The point about adaptive manufacturing systems - that tie what is happening on the production or plant floor back to an organisation's administrative, financial and supply chain systems - is that they enable the shop floor to run at the speed of modern business. They make the shop floor more responsive. They prevent the business being limited by the shop floor.
Zach van der Walt, SAP Africa solution manager, industrial business unit
For instance, without an adaptive manufacturing system in place, when a production line goes down for whatever reason, sales people do not know until some time afterwards that there will be a delay getting product to customers. Also, they rarely know how long it will take to bring the line back on and therefore what to tell customers in terms of when product can be expected. At the same time, any delays on the shop floor have a direct impact on the supply chain and therefore on inventory management and procurement processes.
But in most current manufacturing environments that is just the way it is. The old green screens used on the shop floor are considered enough - mainly because they appear to be simple to use or to provide the kind of information shop floor users are thought to be capable of assimilating. Which is both naïve - and insulting to those working on the shop floor, many of whom are running extremely sophisticated and complex equipment with a high order of expertise.
More importantly, the élitism of keeping sophisticated organisational information for the executive suite and letting the shop floor limp on, on mostly, a less than need-to-know basis is profoundly destructive to the organisation. For one thing, not knowing in realtime what the implications are for the business of events on the shop floor erodes competitive advantage. For another, it is punitive to shareholders, who could be getting a great deal more value out of the organisation if there were no disconnect between the plant and the boardroom.

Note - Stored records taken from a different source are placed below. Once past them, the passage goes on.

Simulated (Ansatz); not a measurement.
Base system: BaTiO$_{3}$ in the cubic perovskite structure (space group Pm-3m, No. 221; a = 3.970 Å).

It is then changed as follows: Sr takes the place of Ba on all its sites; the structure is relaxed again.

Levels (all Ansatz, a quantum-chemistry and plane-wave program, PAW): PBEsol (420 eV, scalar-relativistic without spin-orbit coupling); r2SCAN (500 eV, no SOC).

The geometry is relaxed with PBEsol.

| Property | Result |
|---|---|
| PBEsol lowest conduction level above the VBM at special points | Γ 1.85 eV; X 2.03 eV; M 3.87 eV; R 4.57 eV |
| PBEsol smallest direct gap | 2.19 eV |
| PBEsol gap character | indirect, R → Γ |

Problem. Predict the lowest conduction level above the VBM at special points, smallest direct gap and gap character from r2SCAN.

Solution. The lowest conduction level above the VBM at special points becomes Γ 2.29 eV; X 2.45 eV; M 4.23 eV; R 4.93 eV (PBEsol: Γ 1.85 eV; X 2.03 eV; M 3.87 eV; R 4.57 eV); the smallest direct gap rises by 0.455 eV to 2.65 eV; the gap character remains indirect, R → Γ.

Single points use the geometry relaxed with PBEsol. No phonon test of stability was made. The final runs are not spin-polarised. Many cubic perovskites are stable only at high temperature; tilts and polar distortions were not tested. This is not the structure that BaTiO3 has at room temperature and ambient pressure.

In the end, the argument about whether or not to go with adaptive manufacturing has to come down to profitability.
And companies like Kumba, Lonmin and SA Breweries in South Africa and Kellogs, Dale Corning, Colgate Palmolive, Air Products, Eastman Kodak, Philips, and Procter and Gamble in the rest of the world are proving that adaptive manufacturing gives them the ability to profitably replenish the supply chain while dynamically responding to unpredictable change.
It enables them to run manufacturing at the speed of business and deliver performance through high visibility and responsiveness. They can reliably produce to target with year to year cost reductions and quality improvements. Why? Because adaptive manufacturing gives them a central view of manufacturing right from the shop floor through the supply chain and external partners to the executive suite.
And that is possible because adaptive manufacturing is not a one-way street. Certainly, information coming from the plant includes realtime alerts, order status, equipment efficiencies, downtime tracking, reworking, and scrap rates - all of which impact the overall administration of the company.
But information flows down to the shop floor, too. Production orders, material inventory level, inspection data, master recipes, material details, and maintenance works orders can all be pushed through simplified user interfaces back into the manufacturing execution systems (MES) - putting the shop floor in a position to synchronise its operations to the needs of the business.
Also, through relevant analysis of shop floor data, both the shop floor and the executive suite can make decisions on the cost implications of changes to the business or changes to the shop floor. Why would any manufacturing executive and shop floor manager not want those kinds of capabilities? Where is the profit in hanging on to the green screens?